IPPR predicts public spending squeeze

11 Mar 04
Chancellor Gordon Brown faces tough choices over public spending and may have to cut investment in key services to balance the Treasury's books, according to an influential think-tank.

12 March 2004

Chancellor Gordon Brown faces tough choices over public spending and may have to cut investment in key services to balance the Treasury's books, according to an influential think-tank.

The Institute for Public Policy Research says that if, as expected, Brown uses the Budget on March 17 to confirm the tightest public spending limits since 1998, the era of above-inflation increases for most departments will be over.

The IPPR's senior economist, Peter Robinson, said the announcement would set the scene for 'difficult trade-offs' in the 2004 Spending Review, due in July. 'For most public services, spending as a proportion of gross domestic product will have to remain stable or will have to fall in the next Parliament,' he said.

Total spending by 2007/08 is expected to be 42.1% of GDP, marginally up from 41.9% in 2005/06. Brown is not expected to revise this figure when he addresses Parliament next week.

After the Budget, spending departments will start lobbying the Treasury in earnest for their slice of the cake before Brown finalises the 2005–2008 spending round.

Health is the only area guaranteed to continue receiving generous settlements, reaching 7.9% of GDP by the end of the next spending round. But Robinson warned that, as a result, many other service areas were vulnerable to spending squeezes.

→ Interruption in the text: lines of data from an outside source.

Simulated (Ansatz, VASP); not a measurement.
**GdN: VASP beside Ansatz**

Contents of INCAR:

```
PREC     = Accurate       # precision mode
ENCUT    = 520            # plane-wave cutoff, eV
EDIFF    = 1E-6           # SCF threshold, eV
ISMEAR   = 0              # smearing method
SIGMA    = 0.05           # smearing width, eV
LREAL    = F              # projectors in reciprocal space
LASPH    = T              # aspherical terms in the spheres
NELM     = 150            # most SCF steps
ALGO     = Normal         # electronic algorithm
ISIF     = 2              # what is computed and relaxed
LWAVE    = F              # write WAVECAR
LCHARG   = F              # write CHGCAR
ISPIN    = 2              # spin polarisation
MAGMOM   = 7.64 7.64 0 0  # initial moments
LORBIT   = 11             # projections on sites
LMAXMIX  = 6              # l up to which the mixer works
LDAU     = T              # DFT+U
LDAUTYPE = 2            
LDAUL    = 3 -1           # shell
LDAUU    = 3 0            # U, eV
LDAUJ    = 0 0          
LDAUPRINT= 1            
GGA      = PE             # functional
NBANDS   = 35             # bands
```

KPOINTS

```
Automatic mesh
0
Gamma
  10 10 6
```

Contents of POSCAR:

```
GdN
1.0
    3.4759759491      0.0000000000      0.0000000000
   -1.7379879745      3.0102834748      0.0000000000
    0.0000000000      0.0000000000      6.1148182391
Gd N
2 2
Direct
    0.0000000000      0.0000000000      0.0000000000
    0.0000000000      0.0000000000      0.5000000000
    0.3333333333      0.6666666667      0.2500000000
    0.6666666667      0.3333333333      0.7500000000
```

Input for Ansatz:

Education funding, which has previously been as generous as that for health, should be frozen at its proportion of GDP, Robinson said. 'The education budget cannot be allowed to rise if the government is to continue to make progress on its child poverty targets and to avoid slashing the transport budget.'

Robinson also said that, to protect the government's priority areas, the proportion of GDP spent on agriculture and industry support would have to be cut, and the housing and defence budgets would have to be frozen.

Also this week, Mori released a pre-Budget poll showing that the public is pessimistic about the long-term prospects for public services and the economy.

Just 30% of respondents agreed that the government's policies would improve services, compared with 57% who disagreed and 13% who were neutral. On the economy, 37% agree that the government's policies will improve it, down from 48% six months ago.